We found ourselves back at Hadski’s for the second time the other week, this time for a friend’s birthday celebration. The restaurant was buzzing – as to be expected for a Friday evening – with our party of 8 contributing much of the chatter.
As on our first visit, all the starters sounded so tantalising that I had trouble choosing just one. I finally decided on the spaghetti nero with squid, clams, mussels and chorizo (£7.50), which appeared as a sizable mound with more seafood than pasta. Together with the tomato sauce, the cucumber ribbons interweaved with the pasta lent a clean, light taste to the dish.
A taste of the smoked seafood chowder (£5.50) revealed that it was thick, buttery and fragrant. It came in a large bowl as well, and was far better value than the crab croquettes we had the last time.
While E went for the filet steak with peppercorn sauce (£23) again – which he assured me was just as good as before – I decided to try the special of the day’s mixed grill (about £21) instead. For how could I resist ordering a dish with rump steak, lamb chop, pork belly, chorizo, duck egg, tomato and mushroom, served with a side of chips?
The price led me to expect far smaller portions, hence was surprised and slightly daunted at the sight before me. The quality of the dish was as mixed as what went into it: the steak was (over)cooked to medium well, dry and chewy; the chorizo was too spicy with chilli and whole cardamom pods in it; the lamb was tender but slightly tasteless.
Yet, all of these sub-par meats were eclipsed and erased by the sheer deliciousness of the pork belly – honey glazed, very slightly charred at the edges and infused with flavour throughout. The dish had two pieces of this divine meat that reminded me of Chinese roast pork (char siu), and I couldn’t have been happier.
Despite being stuffed – I’d ditched most of the sausage and half the rump steak – gluttony prevailed and we ordered desserts as well. E’s apple crumble was served like a sundae, and though scrumptious was awkward to eat. The parts that made up the crumble were arranged in layers – apple at the bottom, ice cream and crumble above – but the long sundae spoon was too small to effectively get all three in one scoop.

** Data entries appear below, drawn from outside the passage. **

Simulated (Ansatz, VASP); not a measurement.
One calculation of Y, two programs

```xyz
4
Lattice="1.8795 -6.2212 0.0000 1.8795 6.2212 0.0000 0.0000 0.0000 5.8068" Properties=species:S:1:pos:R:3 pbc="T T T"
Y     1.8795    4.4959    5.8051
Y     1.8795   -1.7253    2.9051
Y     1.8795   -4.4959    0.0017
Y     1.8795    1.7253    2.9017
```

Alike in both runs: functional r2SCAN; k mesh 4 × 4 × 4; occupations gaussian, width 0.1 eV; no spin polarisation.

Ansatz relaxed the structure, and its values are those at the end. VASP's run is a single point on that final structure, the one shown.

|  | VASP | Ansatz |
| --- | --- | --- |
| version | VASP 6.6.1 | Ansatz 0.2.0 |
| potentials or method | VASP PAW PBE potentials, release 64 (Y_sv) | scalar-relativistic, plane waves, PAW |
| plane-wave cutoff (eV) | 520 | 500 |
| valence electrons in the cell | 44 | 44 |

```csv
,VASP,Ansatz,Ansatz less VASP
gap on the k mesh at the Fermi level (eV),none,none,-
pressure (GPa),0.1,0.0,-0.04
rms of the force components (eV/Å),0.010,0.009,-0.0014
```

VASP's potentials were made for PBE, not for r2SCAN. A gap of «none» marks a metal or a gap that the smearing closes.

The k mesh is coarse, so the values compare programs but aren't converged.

Feeling adventurous, I went for something different and got the pineapple tart tatin. The crust was soggy and difficult to cut through cleanly with a fork, which resulted in some inelegant sawing using the fork and spoon I was given.
Worst of all, I don’t know what possessed Hadskis to scatter pepper corn over the dessert. After a nasty surprise from the first mouthful, I scrapped all the peppercorn off but its taste still lingered on the ice cream, spoiling the entire dish and leaving me unsatisfied. So much for trying something new – I’ll stick to chocolate in future!